Tamay comments on Is AI Progress Impossible To Predict?

Tamay 15 May 2022 18:49 UTC
10 points
This is super interesting. Are you able to share the underlying data?
- alyssavance 15 May 2022 19:03 UTC
  11 points
  Parent
  I just got it from the papers and ran a linear regression, using pdftables.com to convert from PDF to Excel. I used pages 68 and 79 in the Gopher paper:
  https://arxiv.org/pdf/2112.11446.pdf
  Page 35 in the Chinchilla paper:
  https://arxiv.org/pdf/2203.15556.pdf
  Pages 79 and 80 in the PaLM paper:
  https://arxiv.org/pdf/2203.15556.pdf
  - Tamay 15 May 2022 19:17 UTC
    1 point
    Parent
    Thanks, though I was hoping for something like a Google Sheet containing the data.
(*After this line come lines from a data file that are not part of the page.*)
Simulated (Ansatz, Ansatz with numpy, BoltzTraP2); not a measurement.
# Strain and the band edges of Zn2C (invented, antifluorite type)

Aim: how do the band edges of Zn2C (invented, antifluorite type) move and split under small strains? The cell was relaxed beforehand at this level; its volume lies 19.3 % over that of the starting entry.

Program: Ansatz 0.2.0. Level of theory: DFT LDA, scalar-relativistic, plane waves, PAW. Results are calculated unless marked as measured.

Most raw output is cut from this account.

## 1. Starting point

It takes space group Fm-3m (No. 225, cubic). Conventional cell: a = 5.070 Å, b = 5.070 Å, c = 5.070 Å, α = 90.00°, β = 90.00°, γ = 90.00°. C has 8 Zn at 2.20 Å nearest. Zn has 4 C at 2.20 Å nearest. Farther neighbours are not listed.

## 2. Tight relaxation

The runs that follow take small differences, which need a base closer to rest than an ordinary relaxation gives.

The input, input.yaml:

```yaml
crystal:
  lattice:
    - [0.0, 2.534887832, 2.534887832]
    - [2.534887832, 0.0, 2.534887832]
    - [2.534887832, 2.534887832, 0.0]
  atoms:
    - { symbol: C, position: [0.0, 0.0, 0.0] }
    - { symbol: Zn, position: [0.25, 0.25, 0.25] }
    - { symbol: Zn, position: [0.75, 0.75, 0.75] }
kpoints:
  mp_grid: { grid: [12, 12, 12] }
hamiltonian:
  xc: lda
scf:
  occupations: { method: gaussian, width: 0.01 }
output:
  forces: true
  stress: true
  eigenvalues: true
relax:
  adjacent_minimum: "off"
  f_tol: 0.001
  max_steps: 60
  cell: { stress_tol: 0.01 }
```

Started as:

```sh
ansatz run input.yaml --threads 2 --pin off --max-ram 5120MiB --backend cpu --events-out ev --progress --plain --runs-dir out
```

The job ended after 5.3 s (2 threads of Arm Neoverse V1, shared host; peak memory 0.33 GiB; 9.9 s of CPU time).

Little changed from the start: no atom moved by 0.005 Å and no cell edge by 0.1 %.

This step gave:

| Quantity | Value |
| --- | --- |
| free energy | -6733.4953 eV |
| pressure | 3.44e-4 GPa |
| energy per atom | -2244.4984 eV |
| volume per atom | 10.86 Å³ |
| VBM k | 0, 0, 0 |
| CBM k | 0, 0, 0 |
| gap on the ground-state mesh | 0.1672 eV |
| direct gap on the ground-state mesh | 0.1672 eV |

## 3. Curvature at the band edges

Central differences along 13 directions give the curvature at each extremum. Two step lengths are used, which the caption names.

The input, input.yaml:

    - alyssavance 15 May 2022 19:29 UTC
      15 points
      Parent
      OK, here’s a Google sheet I just threw together: https://docs.google.com/spreadsheets/d/1Y_00UcsYZeOwRuwXWD5_nQWAJp4A0aNoySW0EOhnp0Y/edit?usp=sharing
      - Tamay 15 May 2022 20:30 UTC
        25 points
        Parent
        Thanks! At least for Gopher, if you look at correlations between reductions in log-error (which I think is the scaling laws literature suggests would be the more natural framing) you find a more tighter relationship, particularly when looking at the relatively smaller models.
        alyssavance 15 May 2022 21:07 UTC
        9 points
        Parent
        Thanks! Is the important thing there log-error, though, or just that if the absolute performance difference between models is small enough, then different task performance between the two is noise (as in parallel runs of the same model) and you do wind up reverting to the mean?
        I can’t get the image to display, but here’s an example of how you get a negative correlation if your runs are random draws from the same Gaussian:
        https://i.imgur.com/xhtIX8F.png
        Tamay 15 May 2022 21:19 UTC
        1 point
        Parent
        I’m not sure what you mean; I’m not looking at log-odds. Maybe the correlation is an artefact from noise being amplified in log-space (I’m not sure), but it’s not obvious to me that this isn’t the correct way to analyse the data.
        Lukas Finnveden 18 May 2022 12:22 UTC
        6 points
        Parent
        Here’s the corresponding graph for the non-logged difference, which also displays a large correlation.
        ESRogs 15 May 2022 21:21 UTC
        5 points
        Parent
        Nitpick: wouldn’t this graph be much more natural with the x and y axes reversed? I’d want to input the reduction in log-error over a cheaper compute regime to predict the reduction in log-error over a more expensive one.
        Neel Nanda 15 May 2022 22:37 UTC
        4 points
        Parent
        How much does this change when you remove the big outlier in the top left?